Valuation Question: STNL on Same Parcel as Shopping Center

I have been asked to value a property that has an STNL (food use) that sits on a pad within a shopping center. The shopping center and the single tenant building are on the same parcel.

Currently, I am urderwriting the investment and was curious whether there is a best practice for a property in this type of format. Should I just consider the single tenant building as if it were just another tenant in the shopping center? Should any additional consideration be given to the creditworthiness of the tenant in the single tenant building?

Thoughts or suggestions?

 
Best Response

There would not be any premium achieved simply because they are on the same parcel.

If the SNTL was purchased/financed as its own collateral (not including the shopping center space), it would almost certainly be subdivided from the rest of the center before/at closing of the transaction. At that point you would value it as you would any other shadow anchored property.
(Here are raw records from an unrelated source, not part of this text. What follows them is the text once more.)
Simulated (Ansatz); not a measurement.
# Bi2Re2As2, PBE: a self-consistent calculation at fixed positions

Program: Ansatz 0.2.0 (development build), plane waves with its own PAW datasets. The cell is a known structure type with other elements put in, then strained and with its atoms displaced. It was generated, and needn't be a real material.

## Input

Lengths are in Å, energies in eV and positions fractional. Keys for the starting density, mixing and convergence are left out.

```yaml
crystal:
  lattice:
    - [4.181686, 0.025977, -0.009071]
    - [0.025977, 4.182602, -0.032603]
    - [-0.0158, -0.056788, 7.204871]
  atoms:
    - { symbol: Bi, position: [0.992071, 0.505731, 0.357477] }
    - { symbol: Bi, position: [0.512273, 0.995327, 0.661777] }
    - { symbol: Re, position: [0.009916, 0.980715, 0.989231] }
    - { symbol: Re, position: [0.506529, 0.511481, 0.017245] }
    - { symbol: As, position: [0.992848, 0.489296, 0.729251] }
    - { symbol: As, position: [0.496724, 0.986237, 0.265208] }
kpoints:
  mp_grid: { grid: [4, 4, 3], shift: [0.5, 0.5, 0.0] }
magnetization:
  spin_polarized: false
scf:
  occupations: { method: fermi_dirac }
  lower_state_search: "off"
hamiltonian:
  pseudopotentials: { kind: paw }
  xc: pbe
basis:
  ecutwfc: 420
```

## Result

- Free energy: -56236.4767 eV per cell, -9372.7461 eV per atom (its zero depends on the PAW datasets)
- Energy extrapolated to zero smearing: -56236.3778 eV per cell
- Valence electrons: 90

To cre_questions point, yes the pad itself would likely generate a premium relative to a similar property without a shadow anchor, since you do have a (presumably) national/credit tenant to drive traffic.

 

What's the purpose of the valuation? That would dictate how I'd look at it.

E.g. if I'm buying the center and can split the parcels and sell the pad standalone, then yeah I would probably ascribe a higher value / lower cap rate to it. If I'm looking at cash flows as a lender with no intent to release parts of my collateral, then I'd just lump it in with the rest of my cash flows.